What happens when an entire beauty team has been on set for hours and working hard? HUNGER! In today’s post, I wanted to keep things simple and talk about a different part of the craft. Craft services. Simply the food and refreshments that are provided during extended projects and shoots.
When scheduling a shoot longer than three hours, some kind of refreshment should be provided. For sessions longer than 6 hours, expect to have two to three extended breaks and on set snacks.
Having refreshments will help keep up the energies of all involved. Here are some tips when it comes to setting up craft services.
While pretty trays make great visuals, whats more important is what is IN the trays. Plural finger foods go a long way. Crackers, cheese slices, sliced meats, cookies and other snacks are great.
Have enough cups and serving utensils available. Try to minimize the need to physically touch food, especially foods that the person will not be taking for themselves.
If possible have a hand wash station/sanitizing station.
If on location, have individually wrapped items or individual portions.
For me, the standard ratio is 2:1 for each person there for snacks/fruits. This way crew can have options. I’ve found if you got 3:1 there is significant waste, and if you got 1:1, it often isn’t enough.
When serving drinks, individual servings are better, unless you have some sort of dispensing system. The best part about small 6 ounce bottles and cans, is the ability to use leftovers for future sessions and events. The worst part is excess waste/trash, so try and recycle as much as possible.
(Don’t) Be Cheap
Depending on the crowd and/or shoot, you may not have to have $5 water bottles on set. Often you can find premium labeled snacks and drinks, available in smaller sizes for a great value. This is where quality matters more than quantity. Establish a cost per person, and maintain that budget.
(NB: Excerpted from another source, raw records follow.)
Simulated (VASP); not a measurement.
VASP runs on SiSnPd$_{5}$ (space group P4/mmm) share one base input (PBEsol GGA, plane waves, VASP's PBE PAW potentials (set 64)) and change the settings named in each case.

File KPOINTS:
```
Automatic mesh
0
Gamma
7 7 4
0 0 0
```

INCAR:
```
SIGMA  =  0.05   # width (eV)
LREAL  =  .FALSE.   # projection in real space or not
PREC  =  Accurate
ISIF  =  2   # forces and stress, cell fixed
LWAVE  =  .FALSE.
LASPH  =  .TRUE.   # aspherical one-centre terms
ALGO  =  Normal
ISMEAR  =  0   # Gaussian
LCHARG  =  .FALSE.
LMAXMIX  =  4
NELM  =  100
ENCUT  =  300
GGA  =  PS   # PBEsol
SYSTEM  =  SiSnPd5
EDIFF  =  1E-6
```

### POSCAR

For smaller shoots and sessions, craft services seems to be a tradition that is coming to an end, but this could be a great opportunity to find a new marketing partner. I try to use local businesses when possible. It may not seem like a big deal, but an extra $100 to a local breakfast spot goes a long way for one sale, and can often feed about 15-30 people. Just call them up, tell them what you are needing, and let them worry about delivery, utensils, setup, and sometimes, even cleanup.
Do you currently provide craft services to your shoots and sessions? What are some of your tips?